Supreme Court of India2017Constitutional Law

Justice K.S. Puttaswamy (Retd.) v Union of India

(2017) 10 SCC 1; AIR 2017 SC 4161 — 9-judge Constitutional Bench (Chief Justice J.S. Khehar, Justice D.Y. Chandrachud, and 7 others)

A unanimous 9-judge Bench held that the right to privacy is a fundamental right under Article 21 of the Constitution, overruling M.P. Sharma and Kharak Singh.

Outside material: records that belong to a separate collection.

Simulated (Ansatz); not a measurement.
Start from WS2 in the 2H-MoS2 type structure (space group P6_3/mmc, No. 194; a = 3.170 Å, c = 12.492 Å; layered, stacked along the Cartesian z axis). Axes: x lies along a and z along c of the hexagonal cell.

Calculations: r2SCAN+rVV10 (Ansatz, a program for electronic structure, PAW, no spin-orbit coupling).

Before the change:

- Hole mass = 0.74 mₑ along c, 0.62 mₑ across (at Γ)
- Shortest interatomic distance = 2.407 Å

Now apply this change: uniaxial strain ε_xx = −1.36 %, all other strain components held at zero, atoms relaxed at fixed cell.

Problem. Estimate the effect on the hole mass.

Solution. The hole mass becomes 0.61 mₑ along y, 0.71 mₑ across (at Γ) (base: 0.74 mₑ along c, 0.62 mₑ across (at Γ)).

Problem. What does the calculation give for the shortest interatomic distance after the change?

On 24 August 2017, a nine-judge Constitutional Bench of the Supreme Court delivered a unanimous verdict that transformed India's fundamental rights landscape: **the right to privacy is a fundamental right** under the Indian Constitution, protected primarily by Article 21. *Justice K.S. Puttaswamy (Retd.) v Union of India* is a judgment of extraordinary breadth and scholarly depth, with six separate concurring opinions. It overruled two older decisions — *M.P. Sharma v Satish Chandra* (1954) and *Kharak Singh v State of U.P.* (1963) — which had denied the existence of a constitutionally protected right to privacy.


Background & Facts


The immediate trigger for the case was the Aadhaar biometric identification system, which the Government of India was aggressively rolling out. Justice K.S. Puttaswamy, a retired Karnataka High Court judge, filed a writ petition challenging Aadhaar, arguing that the compulsory collection of biometric data (fingerprints, iris scans) violated the right to privacy. The Union of India's preliminary objection was categorical: there is no fundamental right to privacy in the Indian Constitution.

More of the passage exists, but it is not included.